The most wonderful time of year can feel like one of the worst if there's been a loss in the family. Talking about it may help.
FOX's Lisa Brady reports in this week's 'FOX on Family':
The holidays can be emotionally challenging, especially after a death in the family. I lost my grandma last year and while I know she'd want me to enjoy Christmas, it can help children cope with a more recent loss if adults to open up.
(Trachta): "When adults are open about it, it gives children permission to talk about their own feelings and to ask questions that they might have."
Long-time teacher and author Laurie Trachta, says you may have to seize the moment; if a younger child heard you talking on the phone for instance... Or, create an opportunity with a joint activity, maybe coloring or a game, then share how you're feeling:
(Trachta): "You know it's been three weeks since grandma died and I don't know about you, but I'm missing her."
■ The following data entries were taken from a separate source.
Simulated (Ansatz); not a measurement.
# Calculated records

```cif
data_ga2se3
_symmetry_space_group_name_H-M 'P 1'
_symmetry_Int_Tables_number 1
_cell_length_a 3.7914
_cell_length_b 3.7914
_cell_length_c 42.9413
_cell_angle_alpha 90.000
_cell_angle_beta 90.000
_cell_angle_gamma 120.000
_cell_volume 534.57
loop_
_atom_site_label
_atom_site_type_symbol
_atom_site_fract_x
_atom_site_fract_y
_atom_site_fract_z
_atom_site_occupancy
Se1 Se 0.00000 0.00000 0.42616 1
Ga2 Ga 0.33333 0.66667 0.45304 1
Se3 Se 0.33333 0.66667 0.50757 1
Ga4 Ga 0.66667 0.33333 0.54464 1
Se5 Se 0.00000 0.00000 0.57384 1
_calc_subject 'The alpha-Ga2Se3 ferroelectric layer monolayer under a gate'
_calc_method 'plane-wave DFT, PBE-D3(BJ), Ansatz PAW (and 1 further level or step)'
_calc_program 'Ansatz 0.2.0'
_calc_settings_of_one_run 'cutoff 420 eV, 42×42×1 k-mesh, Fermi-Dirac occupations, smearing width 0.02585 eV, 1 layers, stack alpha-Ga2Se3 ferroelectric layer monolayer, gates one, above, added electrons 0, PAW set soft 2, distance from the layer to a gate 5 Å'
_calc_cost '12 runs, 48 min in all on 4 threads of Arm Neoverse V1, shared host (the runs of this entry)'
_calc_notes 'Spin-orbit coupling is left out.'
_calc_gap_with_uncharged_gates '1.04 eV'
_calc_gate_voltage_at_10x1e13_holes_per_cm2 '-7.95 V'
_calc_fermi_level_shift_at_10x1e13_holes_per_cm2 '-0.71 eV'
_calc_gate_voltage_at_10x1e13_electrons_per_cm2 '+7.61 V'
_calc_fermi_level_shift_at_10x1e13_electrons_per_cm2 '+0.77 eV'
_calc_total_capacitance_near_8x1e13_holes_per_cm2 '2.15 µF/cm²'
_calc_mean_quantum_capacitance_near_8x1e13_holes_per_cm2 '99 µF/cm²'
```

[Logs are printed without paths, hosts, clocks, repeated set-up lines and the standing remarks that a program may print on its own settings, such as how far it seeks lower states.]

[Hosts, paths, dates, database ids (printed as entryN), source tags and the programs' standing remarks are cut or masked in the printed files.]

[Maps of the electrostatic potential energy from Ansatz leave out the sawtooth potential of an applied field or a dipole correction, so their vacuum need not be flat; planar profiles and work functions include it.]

Especially important if there's any sign a child may not be coping well, like changes in normal behavior. Trachta also says something tangible can help the healing process, a book or video they can turn to. Her book is called 'Can the Sad Come Out?'
With FOX on Family, I'm Lisa Brady.
Laurie Trachta has a Bachelors Degree in Education and a Masters Degree in School Counseling. She has taught grades 1-8 as well as adult education and spent over 20 years working with high risk junior high students. Her children's book, Can The Sad Come Out?, is designed to help adults talk to kids about death and grief.